During the intraday, Bitcoin was trading at $36,954. The crypto market leader with a market cap of $691,522,863,909. On Monday, the price of Bitcoin surpassed the psychological barrier of $40K for the first time since June 16.

But despite the rebound in bitcoin prices, institutional investors seem to lack interest, with the institutional sentiment remains bearish.

Analysis company CoinShares released a report entitled “Digital Asset Fund Flows Weekly” on Monday, July 26. The report indicates the net outflow of digital asset investment products has reached $28 million, which is the third consecutive week of outflow of funds.

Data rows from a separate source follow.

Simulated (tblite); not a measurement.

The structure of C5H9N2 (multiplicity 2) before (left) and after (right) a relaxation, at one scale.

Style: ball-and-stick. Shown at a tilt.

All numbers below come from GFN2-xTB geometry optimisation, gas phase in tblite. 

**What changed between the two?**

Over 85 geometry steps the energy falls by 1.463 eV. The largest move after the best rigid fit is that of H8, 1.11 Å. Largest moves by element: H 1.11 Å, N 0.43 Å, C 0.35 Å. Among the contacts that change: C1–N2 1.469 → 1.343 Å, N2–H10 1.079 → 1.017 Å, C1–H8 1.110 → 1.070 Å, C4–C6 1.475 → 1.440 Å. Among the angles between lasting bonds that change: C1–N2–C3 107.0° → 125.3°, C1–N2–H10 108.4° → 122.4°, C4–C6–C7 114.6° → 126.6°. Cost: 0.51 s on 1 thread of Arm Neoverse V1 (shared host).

And the withdrawal of funds comes from Bitcoin. 85% of the total outflow amounting to 24 million funds were drawn from Bitcoin, a virtual currency investment asset, which is the biggest outflow since mid-June.

Coinshares stated that most of the funds showed varying degrees of outflow from Bitcoin and Ethereum. Ethereum also flowed out $7.3 million within a week, while multi-asset funds bucked the trend, with a total net inflow of $3.1 million, stating that:

“Last week’s outflows suggest negative sentiment still pervades the asset class despite more recent constructive comments from key industry players.”

Meanwhile, altcoins’ inflows such as Binance’s BNB token and ripple(XRP) were $0.4 million and $0.7 million, respectively.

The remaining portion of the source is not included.